Finish Your Estate Plan: Ensuring Consistency with Your Property Ownership and Your Plan


You just left your estate-planning attorney’s office, carrying a binder that contains copies of your newly completed estate-planning documents. You feel a sense of accomplishment that you’ve finally accomplished this task. Now you can put the binder someplace safe and know that your intentions will be fully and effectively carried out at your death. Your work is finished, right?

Not necessarily. A common mistake in estate-planning is the failure to title property so that it is actually governed by the terms of your estate-planning documents. Suppose you execute a will and a trust agreement. Your trust agreement only operates on assets owned by the trust (more precisely, by the trustee of your trust). You need to ensure that your property is owned by or payable to your trust, otherwise your trust agreement has no effect upon assets not owned by your trust. Putting your property in trust ownership is referred to as funding your trust.

Ownership is typically determined by how an asset is titled. A bank account titled in the name of Ulysses S. Grant is owned by President Grant individually—not his trust. This type of account would NOT be governed by the terms of President Grant’s trust. A bank account titled in the name of Ulysses S. Grant as trustee of the Ulysses S. Grant Revocable Trust is owned by President Grant’s trust. This type of account WOULD be governed by the terms of President Grant’s trust.

In general, there are two ways for assets to become trust property.
  1. Re-title the asset in the name of the trust;
  2. Make the trust beneficiary of certain assets during your lifetime.
In fact, your attorney probably sent you off with written instructions for how to do this task. For example, President Grant could fund his trust with his bank account by visiting the bank and executing paperwork to change ownership of the account to himself as trustee of his trust.

Otherwise, if you are the sole owner of an asset at your death, and if you leave a will that “pours over” your sole-ownership assets to your trust, then those assets will ultimately pass to your trust after death. This second approach is risky because there are many types of ownership where the property is not subject to your will—and if the property is not subject to your will, then your will cannot “pour over” the asset to your trust.

What Types of Property Ownership are not Subject to Your Will?

Beneficiary Designations: It is common for the owner of an IRA, 401(k), life insurance policy or brokerage account to be asked to designate the beneficiary of the account, who will automatically receive the account at the death of the owner. Property in an account that is subject to a beneficiary designation will not pass under your will or trust unless your estate or your trust is the beneficiary.  

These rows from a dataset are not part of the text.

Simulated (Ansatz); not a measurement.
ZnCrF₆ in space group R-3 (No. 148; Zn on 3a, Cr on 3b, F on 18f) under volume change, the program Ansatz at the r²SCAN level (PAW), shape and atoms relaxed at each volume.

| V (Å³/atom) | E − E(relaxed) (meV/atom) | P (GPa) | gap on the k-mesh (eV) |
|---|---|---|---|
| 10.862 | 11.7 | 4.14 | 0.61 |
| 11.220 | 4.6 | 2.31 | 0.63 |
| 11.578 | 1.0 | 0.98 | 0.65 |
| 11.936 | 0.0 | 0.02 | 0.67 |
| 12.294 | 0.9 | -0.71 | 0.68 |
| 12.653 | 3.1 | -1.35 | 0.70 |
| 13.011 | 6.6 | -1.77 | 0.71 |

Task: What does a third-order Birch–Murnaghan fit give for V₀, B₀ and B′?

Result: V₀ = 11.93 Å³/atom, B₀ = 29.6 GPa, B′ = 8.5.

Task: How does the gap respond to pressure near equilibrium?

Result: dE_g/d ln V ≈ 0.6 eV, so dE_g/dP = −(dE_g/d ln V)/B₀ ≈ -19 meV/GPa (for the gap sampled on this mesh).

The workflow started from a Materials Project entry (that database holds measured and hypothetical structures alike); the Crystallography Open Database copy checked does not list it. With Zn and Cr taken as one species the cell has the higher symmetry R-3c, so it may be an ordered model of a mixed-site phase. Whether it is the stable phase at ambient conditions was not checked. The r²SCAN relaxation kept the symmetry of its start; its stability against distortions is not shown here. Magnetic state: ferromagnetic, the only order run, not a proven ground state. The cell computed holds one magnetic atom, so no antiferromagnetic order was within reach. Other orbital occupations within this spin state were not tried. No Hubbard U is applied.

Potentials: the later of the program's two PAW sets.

Joint with Survivorship Property: Property that is owned jointly by you and another owner, with the “right of survivorship,” will pass automatically to the surviving owner, if you die first. This is a common form of ownership for real property and bank accounts. Property that is jointly owned with right of survivorship will not pass under your will or your trust.

If you have an estate plan, then you should carefully review how your property is titled and whether any property is subject to a right of survivorship or a beneficiary designation. Property should be re-titled in the name of your trust or your trust should be designated as beneficiary, if applicable. Beneficiary designations can be revoked, if they are contrary to your intentions as set forth in your estate-planning documents. Reviewing and changing how your property is titled is absolutely necessary to make sure your intentions are fully carried out.